Eliminate data loading pause between train and val loops

Connor_Anderson · September 22, 2020, 9:53pm

I’m wondering if anyone has tried to do this. When shifting from train to val or vice versa, there is a pause in training as the active DataLoader changes and begins filling up it’s queue of batches (I’m talking particularly about using the torch.utils.data.DataLoader with num_workers > 1). When using large batches, this pause can be significant. Is there some way to have the next dataloader start queuing batches as soon as the previous one is finished buffering; even if the model hasn’t processed all those batches yet?

tom · September 23, 2020, 8:49am

So the dataloaders are initialized when the iterator is created. You could look into creating the iterator right after loading your last batch of data with the other iterator.
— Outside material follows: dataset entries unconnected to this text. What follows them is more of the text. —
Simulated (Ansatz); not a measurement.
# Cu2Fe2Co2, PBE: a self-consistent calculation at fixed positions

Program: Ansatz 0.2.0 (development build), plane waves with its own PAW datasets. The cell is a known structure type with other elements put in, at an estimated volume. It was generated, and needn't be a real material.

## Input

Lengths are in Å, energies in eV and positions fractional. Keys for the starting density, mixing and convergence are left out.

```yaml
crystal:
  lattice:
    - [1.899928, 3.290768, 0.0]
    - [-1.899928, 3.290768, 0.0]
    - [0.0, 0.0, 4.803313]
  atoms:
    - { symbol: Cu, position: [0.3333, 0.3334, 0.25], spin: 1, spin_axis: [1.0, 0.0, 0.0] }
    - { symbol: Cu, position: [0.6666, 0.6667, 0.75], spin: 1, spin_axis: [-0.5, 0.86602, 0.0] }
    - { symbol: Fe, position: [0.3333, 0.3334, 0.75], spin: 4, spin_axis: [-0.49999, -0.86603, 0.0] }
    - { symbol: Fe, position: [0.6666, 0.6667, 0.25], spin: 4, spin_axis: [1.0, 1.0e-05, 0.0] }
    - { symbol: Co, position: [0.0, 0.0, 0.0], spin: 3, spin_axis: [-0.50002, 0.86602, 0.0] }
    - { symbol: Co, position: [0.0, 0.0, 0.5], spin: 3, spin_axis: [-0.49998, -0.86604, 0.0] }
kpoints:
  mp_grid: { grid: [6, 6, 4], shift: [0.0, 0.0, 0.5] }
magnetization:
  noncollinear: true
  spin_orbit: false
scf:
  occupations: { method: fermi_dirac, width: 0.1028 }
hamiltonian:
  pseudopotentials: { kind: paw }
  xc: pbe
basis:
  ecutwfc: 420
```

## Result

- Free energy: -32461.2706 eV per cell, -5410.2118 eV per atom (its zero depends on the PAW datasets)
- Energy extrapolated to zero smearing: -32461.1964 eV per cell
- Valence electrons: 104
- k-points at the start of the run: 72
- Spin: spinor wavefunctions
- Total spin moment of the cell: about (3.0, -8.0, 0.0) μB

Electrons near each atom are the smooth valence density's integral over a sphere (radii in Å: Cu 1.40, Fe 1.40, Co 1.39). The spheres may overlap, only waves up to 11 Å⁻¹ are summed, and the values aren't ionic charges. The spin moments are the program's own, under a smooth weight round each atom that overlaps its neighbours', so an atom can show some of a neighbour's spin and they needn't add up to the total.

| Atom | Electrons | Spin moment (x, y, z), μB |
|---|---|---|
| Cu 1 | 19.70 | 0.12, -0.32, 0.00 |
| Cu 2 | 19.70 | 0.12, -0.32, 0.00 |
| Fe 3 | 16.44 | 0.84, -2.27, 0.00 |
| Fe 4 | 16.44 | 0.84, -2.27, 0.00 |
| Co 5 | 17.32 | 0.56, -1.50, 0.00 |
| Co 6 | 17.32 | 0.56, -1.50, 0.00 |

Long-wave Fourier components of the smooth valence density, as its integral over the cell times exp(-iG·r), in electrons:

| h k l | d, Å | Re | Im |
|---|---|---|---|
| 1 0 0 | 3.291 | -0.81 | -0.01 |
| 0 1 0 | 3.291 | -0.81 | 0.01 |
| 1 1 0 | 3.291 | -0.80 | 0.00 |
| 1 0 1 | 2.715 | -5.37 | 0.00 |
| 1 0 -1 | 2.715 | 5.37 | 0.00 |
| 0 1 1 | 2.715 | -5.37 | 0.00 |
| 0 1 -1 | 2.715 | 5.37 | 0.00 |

The other question is whether it is worth the complexity you’d be introducing with it. As you note, this only affects the first batch of each iteration, so if you have a sizeable number of batches, it’ll contribute at most 1/number of batches to the total run time, and you get better leverage from considerably smaller optimizations that affect each batch (from where/when do I do augmentation or other processing to where/how do I store my data).
I’m saying this because in my experience it is very easy to be mislead by intuition when looking at optimizing the overall runtime. This bit is very visible during training (the progress bars aren’t ticking and all) but what kind of speedup of the overall time can you get from eliminating it?

Best regards

Thomas

Connor_Anderson · September 24, 2020, 8:39pm

Thanks Tom, for the suggestion and also for the good point about optimization.